• Oct 20th 2006, 12:24 AM
beta12
1) Which of the following are quadratic integers in Q[sqrt(-5)]?
a) 3/5
b) (3+8sqrt(-5))/5
c) i*sqrt(-5)

Prove your result in each case.

2) Find an element of Q[sqrt(-1)] tht is not a quadratic integer, and yet its norm in Q[sqrt(-1)] is an integer.
• Oct 20th 2006, 03:59 AM
ThePerfectHacker
[QUOTE=beta12;24319]1) Which of the following are quadratic integers in Q[sqrt(-5)]?
a) 3/5
b) (3+8sqrt(-5))/5
c) i*sqrt(-5)

Again, use what I said before, namely that,
$\{1,i\sqrt{5}\}$ forms a basis for the field $\mathbb{Q}(\sqrt{-5})$ viewed as a vector space over $\mathbb{Q}$.
We note that,
$\mathbb{Q}\leq \mathbb{Q}(\sqrt{-5})$
Meaning, that the rationals are contained in this simple extension.

a)Yes, as just explained all rationals are contained thin this field.

b)Yes, it is $\frac{3}{5}+\frac{8}{5}\sqrt{-5}$ so if you select $a=3/5,b=8/5 \in \mathbb{Q}$ as a linear combination for $a+b\sqrt{-5}$ then it works!

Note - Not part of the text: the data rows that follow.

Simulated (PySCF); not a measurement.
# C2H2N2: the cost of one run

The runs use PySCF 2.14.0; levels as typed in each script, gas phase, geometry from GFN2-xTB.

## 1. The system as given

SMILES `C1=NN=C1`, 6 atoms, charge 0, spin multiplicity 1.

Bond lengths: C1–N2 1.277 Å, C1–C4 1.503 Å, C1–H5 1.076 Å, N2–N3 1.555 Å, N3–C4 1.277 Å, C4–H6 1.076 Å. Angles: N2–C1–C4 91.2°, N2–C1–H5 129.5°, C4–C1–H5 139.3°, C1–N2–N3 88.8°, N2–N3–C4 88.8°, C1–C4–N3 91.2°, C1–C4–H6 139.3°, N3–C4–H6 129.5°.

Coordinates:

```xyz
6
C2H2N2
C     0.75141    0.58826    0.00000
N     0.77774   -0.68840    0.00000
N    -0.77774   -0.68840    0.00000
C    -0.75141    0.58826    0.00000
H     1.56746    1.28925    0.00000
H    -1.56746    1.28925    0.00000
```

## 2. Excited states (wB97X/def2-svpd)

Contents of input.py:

c)No, unless you are asking for $i\sqrt{5}$.
• Oct 20th 2006, 05:22 AM
beta12
Hi Perfecthacker,

What about (3+5sqrt(2))/2 ? It can be written as 3/2 + 5/2*sqrt(2) in the form of a +bsqrt(d). So is it a quadratic integer?
• Oct 20th 2006, 07:44 AM
ThePerfectHacker
Quote:

Originally Posted by beta12
Hi Perfecthacker,

What about (3+5sqrt(2))/2 ? It can be written as 3/2 + 5/2*sqrt(2) in the form of a +bsqrt(d). So is it a quadratic integer?

Yes.

But is it not a quadradic integer in $\mathbb{Q}(\sqrt{-5})$
• Oct 20th 2006, 08:36 AM
beta12
Quote:

Originally Posted by ThePerfectHacker
Yes.

But is it not a quadradic integer in $\mathbb{Q}(\sqrt{-5})$

Hi Perfecthacker,

I see.

Can you teach me how to solve the second question?
2) Find an element of Q[sqrt(-1)] tht is not a quadratic integer, and yet its norm in Q[sqrt(-1)] is an integer.

Thank you very much.
• Oct 20th 2006, 09:42 AM
ThePerfectHacker
Quote:

Originally Posted by beta12
Can you teach me how to solve the second question?
2) Find an element of Q[sqrt(-1)] tht is not a quadratic integer, and yet its norm in Q[sqrt(-1)] is an integer.

Not sure about this one. See, I never studied algebraic number theory (noob :( ). However, I was able to answer those questions you had because I studied field theory. The following is going to be a guess, though I am highly certain about it.

The field $\mathbb{Q}(i)$ are the Gaussian integers (rationals is more proper). Hence, any can be expressed as a linear combination,
$a+bi\, \exists a,b\in \mathbb{Q}$
The number,
$\frac{ \sqrt{2} }{2}+i\frac{ \sqrt{2} }{2}$ is not Gaussian. Yet its norm is 1 which is Gaussian.
• Oct 21st 2006, 12:25 AM
beta12
I see. But you are still great at Quadratic field. :)